On December 19, 2017, Gloucester Resources Limited sued the Minister of Planning, appealing the denial of the company’s application to construct an open cut coal mine in New South Wales, the Rocky Hill Coal Project, which proposed to produce 21 million tonnes of coal over a period of 16 years. The Land & Environment Court of New South Wales upheld the government’s denial of the application. The court found that the project was not in the public interest after weighing costs and benefits of the project, including the climate change impacts of the mine’s direct and indirect greenhouse gas emissions. Under Section 4.15(1) of the Environmental Planning & Assessment Act (the EPA), the government is to consider the public interest as part of its review of a development application.
The Department of Planning denied the Rocky Hill Coal Project application in December 2017. After Gloucester Resources Limited appealed the decision, a local community action group called Gloucester Groundswell Inc. was joined to the litigation. The Minister and Groundswell argued that the Rocky Hill Project application should be denied due to the:
1) incompatibility of the proposed mine with the existing, approved and likely preferred uses of nearby land;
2) the adverse visual impacts of the mine;
3) the adverse social impacts of the mine;
4) the uncertainty surrounding the economic and public benefits of the mine which were not shown to be greater than the public costs of the mine; and
5) the Rocky Hill Coal Project is not in the public interest because of the matters in (1) to (4) above and “it is contrary to the principles of ecologically sustainable development because the direct and indirect greenhouse gas emissions of the mine will contribute to climate change.”
As part of its consideration of climate change impacts, the court held that both upstream and downstream emissions of the project should be considered by the Planning Department because the EPA and its regulations require consideration of “the principles of ecologically sustainable development” (“ESD”) which can encompass climate change impacts. The court also pointed to the requirements under the EPA to consider “any environmental planning instrument” and cited language in the State Environmental Planning Policy (Mining, Petroleum Production and Extractive Industries) of 2009 and the 2010 Gloucester Local Environmental Plan as including consideration of ESD and the cumulative greenhouse gas emissions associated with a project. The court recognized the link between these emissions and climate change, remaining unpersuaded by petitioner’s arguments related to market substitution, carbon leakage, the theoretical possibility that other projects would offset these emissions, and the inefficiency of this denial as a mechanism for global abatement of emissions.

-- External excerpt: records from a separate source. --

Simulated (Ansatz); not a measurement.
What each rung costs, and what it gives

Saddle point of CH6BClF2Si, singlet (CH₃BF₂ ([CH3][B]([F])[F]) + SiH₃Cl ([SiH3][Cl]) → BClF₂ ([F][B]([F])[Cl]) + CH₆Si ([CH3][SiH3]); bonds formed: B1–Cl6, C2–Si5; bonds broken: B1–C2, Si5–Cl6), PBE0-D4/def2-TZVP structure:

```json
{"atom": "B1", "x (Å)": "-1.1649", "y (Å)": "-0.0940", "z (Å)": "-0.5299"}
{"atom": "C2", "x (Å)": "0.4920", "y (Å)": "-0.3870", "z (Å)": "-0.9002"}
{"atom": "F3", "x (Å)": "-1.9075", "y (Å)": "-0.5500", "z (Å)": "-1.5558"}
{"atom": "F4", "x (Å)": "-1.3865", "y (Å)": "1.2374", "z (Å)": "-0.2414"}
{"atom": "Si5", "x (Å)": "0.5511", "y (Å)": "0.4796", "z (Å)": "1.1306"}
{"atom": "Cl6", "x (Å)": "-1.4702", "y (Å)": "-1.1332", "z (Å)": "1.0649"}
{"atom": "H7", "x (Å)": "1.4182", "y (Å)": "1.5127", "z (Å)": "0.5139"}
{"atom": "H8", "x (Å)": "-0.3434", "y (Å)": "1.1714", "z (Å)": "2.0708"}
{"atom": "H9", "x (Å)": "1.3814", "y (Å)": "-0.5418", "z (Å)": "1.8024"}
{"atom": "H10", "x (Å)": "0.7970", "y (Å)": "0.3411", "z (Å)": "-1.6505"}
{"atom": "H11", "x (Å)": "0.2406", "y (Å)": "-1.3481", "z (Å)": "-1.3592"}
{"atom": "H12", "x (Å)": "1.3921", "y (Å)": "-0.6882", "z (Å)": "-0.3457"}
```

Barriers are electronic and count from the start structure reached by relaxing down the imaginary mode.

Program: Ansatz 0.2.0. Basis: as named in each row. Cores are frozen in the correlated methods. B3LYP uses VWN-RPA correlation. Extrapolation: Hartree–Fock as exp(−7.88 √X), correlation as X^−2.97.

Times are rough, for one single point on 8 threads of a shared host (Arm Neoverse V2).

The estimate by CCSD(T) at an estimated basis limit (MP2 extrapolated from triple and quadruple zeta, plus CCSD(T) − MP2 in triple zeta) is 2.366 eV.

After weighing the costs and benefits of the project, the court upheld the government’s denial of the application, finding “that the negative impacts of the Project, including the planning impacts on the existing, approved and likely preferred land uses, the visual impacts, the amenity impacts of noise and dust that cause social impacts, other social impacts, and climate change impacts, outweigh the economic and other public benefits of the Project.” While not foreclosing all mining projects, the court ruled that this project was not a “sustainable use” because of the combination of climate change impacts of the project and the high environmental and social costs of locating a coal mine in this particular location.
Gloucester Resources Limited did not file an appeal by the court-designated deadline of May 8, 2019.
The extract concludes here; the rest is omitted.